Starting The Tech Academy was pretty much a no-brainer for Erik Gross. For years the Navy Veteran noticed that the tech world wasn’t as flush with coding talent as it should be. To directly address and fill this void, Gross found himself training others to assist him in his software development efforts. He did this on the side and called it "Prosper IT Academy," putting his experience teaching classes in computer science, physics, electronics, digital circuits, advanced mathematics to excellent use.
A few years into “Prosper IT Academy,” Gross decided to reach out to his longtime friend Jack Stanley with a unique business proposal.
“I was running a different company; I already had a great job that I enjoyed and Erik approached me with a proposal,” Stanley said. “He told me what he envisioned doing with the school and I saw a lot of potential. Not just from a business perspective – I saw that we could really help change peoples’ lives for the better.”
Together the two rebranded the school and, in 2014, The Tech Academy emerged. The curriculum features 19 self-paced courses that train students in the basics of computer science, key programming concepts, web development and software development. By the end of the program, students learn nearly ten programming languages and complete a real-world live project.

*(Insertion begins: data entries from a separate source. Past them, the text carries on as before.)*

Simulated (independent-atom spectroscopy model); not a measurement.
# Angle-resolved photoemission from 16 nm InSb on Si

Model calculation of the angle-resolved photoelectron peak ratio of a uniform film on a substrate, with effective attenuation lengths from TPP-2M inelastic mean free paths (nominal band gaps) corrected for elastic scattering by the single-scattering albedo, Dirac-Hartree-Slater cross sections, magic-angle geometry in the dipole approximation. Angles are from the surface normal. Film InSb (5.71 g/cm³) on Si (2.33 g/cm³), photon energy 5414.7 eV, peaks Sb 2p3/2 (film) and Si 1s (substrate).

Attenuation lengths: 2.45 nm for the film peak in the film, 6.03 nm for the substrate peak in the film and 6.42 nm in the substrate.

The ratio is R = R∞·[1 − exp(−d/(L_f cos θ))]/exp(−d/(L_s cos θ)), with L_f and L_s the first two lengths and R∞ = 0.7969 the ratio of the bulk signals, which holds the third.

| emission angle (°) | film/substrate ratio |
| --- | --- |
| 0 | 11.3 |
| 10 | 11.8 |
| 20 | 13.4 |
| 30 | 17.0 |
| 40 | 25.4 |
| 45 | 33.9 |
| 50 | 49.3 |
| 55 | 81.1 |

The Tech Academy is all about a self-paced, flexible program, and on average the program takes between 10 and 20 weeks (depending on the student’s past experience and exposure to IT). The school also offers open enrollment, meaning students can join at any time, as well as flexible hours to attend Monday through Saturday that fit nearly every schedule.
“We decided to have a training model that is self-paced,” Gross said. “This allows students to move quickly through materials they understand well, but take their time on new or difficult concepts.”
In 2014, The Tech Academy enrolled more than 65 students, and this year they’re expecting three times that amount.
“At the end of the day, we are concerned with: employed graduates that exceed employer expectations. All of our graduates have gotten jobs and several employers have come back to us after hiring one of our grads and asked for more. We have even had unemployed college graduates take our program and then get hired,” Gross said.
Stanley is happy about the decision to start the school with Gross. “We decided to take this ‘side activity’ and create one of the best code schools on the planet,” he said.